On Fri, Jul 22 2022 at 23:41, Sean Christopherson wrote:
> +x86 maintainers, patch 1 most definitely needs acceptance from folks
> beyond KVM.

Thanks for putting us on CC. It seems to be incredibly hard to CC the
relevant maintainers and to get the prefix in the subject straight.

> On Fri, Jul 22, 2022, Andrei Vagin wrote:
>> Another option is the KVM platform. In this case, the Sentry (gVisor
>> kernel) can run in a guest ring0 and create/manage multiple address
>> spaces. Its performance is much better than the ptrace one, but it is
>> still not great compared with the native performance. This change
>> optimizes the most critical part, which is the syscall overhead.
>
> What exactly is the source of the syscall overhead, and what alternatives have
> been explored?  Making arbitrary syscalls from within KVM is mildly terrifying.

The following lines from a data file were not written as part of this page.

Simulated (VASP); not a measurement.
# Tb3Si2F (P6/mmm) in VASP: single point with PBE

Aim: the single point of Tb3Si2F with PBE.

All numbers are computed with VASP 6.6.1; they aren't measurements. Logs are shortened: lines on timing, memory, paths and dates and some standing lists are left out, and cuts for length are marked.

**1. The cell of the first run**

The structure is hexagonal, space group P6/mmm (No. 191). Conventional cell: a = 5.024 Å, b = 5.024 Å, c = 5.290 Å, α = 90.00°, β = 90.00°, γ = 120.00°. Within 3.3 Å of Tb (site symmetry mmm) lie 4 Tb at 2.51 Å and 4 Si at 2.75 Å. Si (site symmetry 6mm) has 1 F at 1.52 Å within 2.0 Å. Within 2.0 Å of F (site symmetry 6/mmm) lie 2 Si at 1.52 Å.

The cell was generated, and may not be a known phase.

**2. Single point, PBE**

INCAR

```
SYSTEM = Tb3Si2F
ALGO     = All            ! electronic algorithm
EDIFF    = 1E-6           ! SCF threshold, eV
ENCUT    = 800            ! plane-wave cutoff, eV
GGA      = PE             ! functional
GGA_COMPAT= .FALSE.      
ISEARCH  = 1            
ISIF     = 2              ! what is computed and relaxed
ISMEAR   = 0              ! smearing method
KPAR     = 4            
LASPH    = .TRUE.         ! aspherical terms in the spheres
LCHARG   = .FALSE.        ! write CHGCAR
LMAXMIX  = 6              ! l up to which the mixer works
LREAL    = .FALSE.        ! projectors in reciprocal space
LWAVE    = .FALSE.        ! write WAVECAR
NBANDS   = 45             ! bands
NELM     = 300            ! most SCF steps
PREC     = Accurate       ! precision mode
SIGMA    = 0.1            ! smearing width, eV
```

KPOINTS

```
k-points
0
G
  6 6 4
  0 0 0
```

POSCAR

What's even worse is that this exposes a magic kernel syscall interface
to random driver writers. Seriously no.

This approach is certainly a clever idea, but exposing this outside of a
very restricted and controlled environment is a patently bad idea.

I skimmed the documentation on the project page:

  sudo modprobe kvm-intel && sudo chmod a+rw /dev/kvm

Can you spot the fail?

I gave up reading further as shortly after that gem the page failed to
render sensibly in Firefox. Hint: Graphics

What's completely missing from the cover letter _and_ from the project
documentation is which subset of KVM functionality this is actually
using and how the actual content of the "guest" looks like. It's all
blury handwaving and lots of marketing to me.